Another Word For It Patrick Durusau on Topic Maps and Semantic Diversity

January 27, 2017

You’re the fact-checker now [Wineberg/McGrew Trafficking In Myths]

Filed under: Bias,Critical Reading,Journalism,News — Patrick Durusau @ 11:08 am

You’re the fact-checker now

From the post:

No matter what media stream you depend on for news, you know that news has changed in the past few years. There’s a lot more of it, and it’s getting harder to tell what’s true, what’s biased, and what may be outright deceptive. While the bastions of journalism still employ editors and fact-checkers to screen information for you, if you’re getting your news and assessing information from less venerable sources, it’s up to you to determine what’s credible.

“We are talking about the basic duties of informed citizenship,” says Sam Wineburg, Margaret Jacks Professor of Education.

Wineburg and Sarah McGrew, a doctoral candidate in education, tested the ability of thousands of students ranging from middle school to college to evaluate the reliability of online news. What they found was discouraging: even social media-savvy students at elite universities were woefully unskilled at determining whether or not information came from reliable, unbiased sources.

Winburg and McGrew arrived at the crisis of “biased” news decades, if not centuries too late.

Manufacturing Consent: The Political Economy of the Mass Media by Edward S. Herman and Noam Chomsky, published in 2002, traces the willing complicity of the press in any number of fictions that served the interests of the government and others.

There is a documentary by Mark Achbar and Peter Wintonick about Noam Chomsky and Manufacturing Consent. Total run time is: 2 hours, 40 minutes and 24 seconds. I read the book, did not watch the video. But if you prefer video:

https://www.youtube.com/watch?v=YHa6NflkW3Y

Herman and Chomsky don’t report some of the earlier examples of biased news.

Egyptian accounts of the Battle of Kadesh claim a decisive victory in 1274 or 1273 BCE over the Hittites, accounts long accepted as the literal truth. More recent research treats the Egyptian claims as akin to US claims to winning the war on terrorism.

Winning wars makes good press but no intelligent person takes such claims uncritically.

For the exact details, consider:

The Road to Kadesh: A Historical Interpretation of the Battle Reliefs of King Sety I at Karnak

and, “The Battle of Kadesh: A Debate between the Egyptian and Hittite Perspectives:”

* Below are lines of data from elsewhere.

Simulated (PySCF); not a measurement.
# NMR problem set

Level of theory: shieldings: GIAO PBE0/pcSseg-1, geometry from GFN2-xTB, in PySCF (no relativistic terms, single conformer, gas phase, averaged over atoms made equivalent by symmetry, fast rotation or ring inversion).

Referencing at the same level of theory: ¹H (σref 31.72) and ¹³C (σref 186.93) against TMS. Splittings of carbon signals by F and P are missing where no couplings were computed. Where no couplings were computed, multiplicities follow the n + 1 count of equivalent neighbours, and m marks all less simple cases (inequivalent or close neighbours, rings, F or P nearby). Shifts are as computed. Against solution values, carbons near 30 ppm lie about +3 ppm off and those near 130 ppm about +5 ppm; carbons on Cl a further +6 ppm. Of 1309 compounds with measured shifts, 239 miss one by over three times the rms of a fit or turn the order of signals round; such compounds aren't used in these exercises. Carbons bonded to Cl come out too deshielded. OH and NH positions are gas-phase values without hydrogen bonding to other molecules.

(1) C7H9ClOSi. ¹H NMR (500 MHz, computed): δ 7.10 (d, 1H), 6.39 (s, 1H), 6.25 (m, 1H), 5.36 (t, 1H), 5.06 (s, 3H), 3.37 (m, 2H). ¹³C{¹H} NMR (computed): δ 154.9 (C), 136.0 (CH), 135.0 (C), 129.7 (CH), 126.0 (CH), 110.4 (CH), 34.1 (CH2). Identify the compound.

Or as another example of biased reporting, consider the text of You’re the fact-checker now.

From the post:

“Accurate information is an absolutely essential ingredient to civic health,” says Wineburg.

Ok, so what do you make of the lack of evidence for:

…it’s getting harder to tell what’s true, what’s biased, and what may be outright deceptive[?]

I grant there’s a common myth of a time when it was easier to tell “what’s true, what’s biased and what may be outright deceptive.” But the existence of a common myth doesn’t equate to factual truth.

An article exhorting readers to become fact-checkers that is premised on a myth, in Wineburg’s own words, has a “shaky foundation.”

Sources have always been biased and some calculated to deceive, from those that reported total Egyptian victory at Kadesh to more recent examples by Herman and Chomsky.

Careful readers treat all sources as suspect, especially those not considered suspect by others.


Semi-careful readers may object that I have cited no evidence for:

…it’s getting harder to tell what’s true, what’s biased, and what may be outright deceptive.

being a myth.

“Myth” in this context is a rhetorical flourish to describe the lack of evidence presented by Winburg and McGrew for that proposition.

To establish such a claim, the alleged current inability of students to discern between trustworthy and untrustworthy sources requires:

  1. A baseline of what is true, biased, deceptive for time period X.
  2. Test of students (or others) for discernment of truth/bias/deception in reports during period X.
  3. A baseline of what is true, biased, deceptive for time period Y.
  4. Proof the baselines for periods X and Y are in fact comparable.
  5. Proof the tests and their results are comparable for periods X and Y.
  6. Test of students (or others) for discernment of truth/bias/deception in reports during period Y.
  7. Evaluation of the difference (if any) between the results of tests for periods X and Y.

at a minimum. I have only captured the major steps that come to mind. No doubt readers can supply others that I have overlooked.

Absent such research, analysis and proofs, that can be replicated by others, Wineberg and McGrew are trafficking in common prejudice and nothing more.

Such trafficking is useful for funding purposes but it doesn’t advance the discussion of training readers in critical evaluation of sources.